These movies always start with the premise that the unassuming pops one cubicle over is actually a bad-ass death dealer. In Nobody, that’s Hutch (Odenkirk), a sullen jogger who always seems to miss trash day. When burglars plunder his house, he uses it as an excuse to revisit the part of himself that he hid in his mental basement in order to play house with his wife (Connie Nielsen). Soon, he’s pissed off a shiny suit-wearing Russian mobster (Aleksey Serebryakov) who is willing to blow up the entire city of…wherever this is set.

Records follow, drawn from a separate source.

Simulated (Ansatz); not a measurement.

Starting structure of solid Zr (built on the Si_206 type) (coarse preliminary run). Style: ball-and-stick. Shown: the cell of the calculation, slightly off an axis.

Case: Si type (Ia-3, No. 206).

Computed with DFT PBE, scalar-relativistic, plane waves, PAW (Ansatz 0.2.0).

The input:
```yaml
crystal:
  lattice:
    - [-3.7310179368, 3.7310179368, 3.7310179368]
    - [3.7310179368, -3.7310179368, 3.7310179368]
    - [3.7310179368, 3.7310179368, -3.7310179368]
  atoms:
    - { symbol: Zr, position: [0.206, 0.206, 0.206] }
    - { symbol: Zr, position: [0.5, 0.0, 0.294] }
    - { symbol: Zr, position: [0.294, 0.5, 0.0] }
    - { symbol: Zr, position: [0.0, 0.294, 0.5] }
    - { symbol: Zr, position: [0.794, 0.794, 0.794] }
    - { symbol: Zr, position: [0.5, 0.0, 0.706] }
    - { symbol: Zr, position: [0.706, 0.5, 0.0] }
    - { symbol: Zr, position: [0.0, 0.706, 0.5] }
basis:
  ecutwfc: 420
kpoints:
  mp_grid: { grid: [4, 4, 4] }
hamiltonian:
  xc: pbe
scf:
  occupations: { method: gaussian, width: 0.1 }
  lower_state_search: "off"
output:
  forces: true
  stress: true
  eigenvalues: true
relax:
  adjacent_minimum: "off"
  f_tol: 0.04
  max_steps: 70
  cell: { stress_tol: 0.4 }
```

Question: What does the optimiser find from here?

Director Ilya Naishuller’s paunch-punching papa-centered parable deploys NPR-friendly jazz and oldies over many of its fight sequences. Just to remind you how cool your father used to be before he had to settle down and leave his wild days behind him, Hutch is even friends with a Wu Tang Clan member (RZA)! The violence is mostly wildly cartoony, which is a compliment, as the more realistic things get, the less it feels like absurdist fantasy and the more it feels like CNN.
Odenkirk plays Nobody straight, but there’s a hint of playfulness that feels like a missed opportunity. The film doesn’t actually have anything self-aware or clever to say about the repeating pattern of murder-daddy cinema, although it could/should have. Casting Christopher Lloyd as Hutch’s father sure seems like a missed opportunity to reflect on the cross-generational angst felt by men “of a certain age.”
Unto itself, Nobody is a quick-n-dirty ditty that does its job. And so long as you don’t think too much about what that job is, you’ll be fine. Because what seems to be clear is that there’s a sizeable appetite for imaginary suburban warfare growing out of a foundational and fundamental frustration many white men have with the modern construct of domestic life. But, you know, so long as you sit back and just enjoy the guy from Mr. Show doing murder stuff, it’s “fun.”
Grade = B
Other Critical Voices to Consider
Travis Hopson of Punch Drunk Critics says Nobody is “a fun-but-forgettable shot of adrenaline that never aspires to be more than that.”
Max Weiss of Baltimore Magazine, who is fast becoming one of my favorite reads, says “Nobody is the Axe Body Spray of movies. It’s pseudo cool, it leaves a lingering bad odor, and just because it’ll find an appreciative audience of hormonal teenage boys doesn’t mean it’s actually any good.”
Michelle Kisner at The Movie Sleuth says “Despite the unoriginal premise, Nobody is a briskly directed action film that’s worth a watch just for Odenkirk’s performance.”